Three cheers for Baroness Shackleton ‘Reform of MCA 1973 is urgently needed’.
I was delighted to hear Baroness Fiona Shackleton, that doyenne of family litigation under the MCA, saying this on Radio 4’s PM Programme on 20 March 2023:
“The reality is that certainty stops litigation in a way that uncertainty encourages it. The law is too uncertain as it stands today, 50 years down the line. That’s the problem. It needs urgent action. Not a Law Commission like the pre-nups, which still sits on the stocks not enshrined in law. It needs to be enacted, and it’s urgent.”
This crisply encapsulates a problem horribly familiar to family mediators and divorcing couples. The law is uncertain. Lawyers therefore have space to take very different views about the same case. Too often, couples who are working their way to a reasonably peaceful deal in mediation come to a juddering halt because one solicitor says X and the other solicitor says Y, and the law allows them both to say that their view is a possible outcome, even though X and Y are simply miles apart.
Sure enough, this cropped up for me in a supervision with a mediator this week, where the same familiar story was told.

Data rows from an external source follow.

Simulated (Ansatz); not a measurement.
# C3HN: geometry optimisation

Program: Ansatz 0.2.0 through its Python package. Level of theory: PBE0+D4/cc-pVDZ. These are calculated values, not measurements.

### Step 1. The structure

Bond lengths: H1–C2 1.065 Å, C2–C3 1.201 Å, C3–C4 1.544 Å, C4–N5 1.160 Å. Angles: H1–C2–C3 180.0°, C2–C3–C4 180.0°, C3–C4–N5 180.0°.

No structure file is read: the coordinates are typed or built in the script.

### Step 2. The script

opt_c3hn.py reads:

The case involved a couple in their 30s, a 10 year marriage, and two children under 8. He earns around £100,000 net; her income since the children arrived is around £10,000. They own a house with equity of £600,000 and £300,000 mortgage. Not much in the way of savings or pension. He has moved out and is living with a new partner. She remains based in the home.
Notwithstanding the potential for emotional upset, these two are determined to end things well between them. They see the long future ahead as parents and want the best for their children. They’ve self-referred to mediation. Both say at the outset ‘We really want to avoid conflict; we just want to sort this out sensibly’.
They work well with the mediator. Arrangements for the children are agreed, Form Es are exchanged and a constructive discussion about financial disclosure takes place. The mediation moves into the next stage, to look at housing options for them. He doesn’t want to disrupt her or the children and is not rushing for his stake in the house; they talk about a Mesher arrangement as a possible option.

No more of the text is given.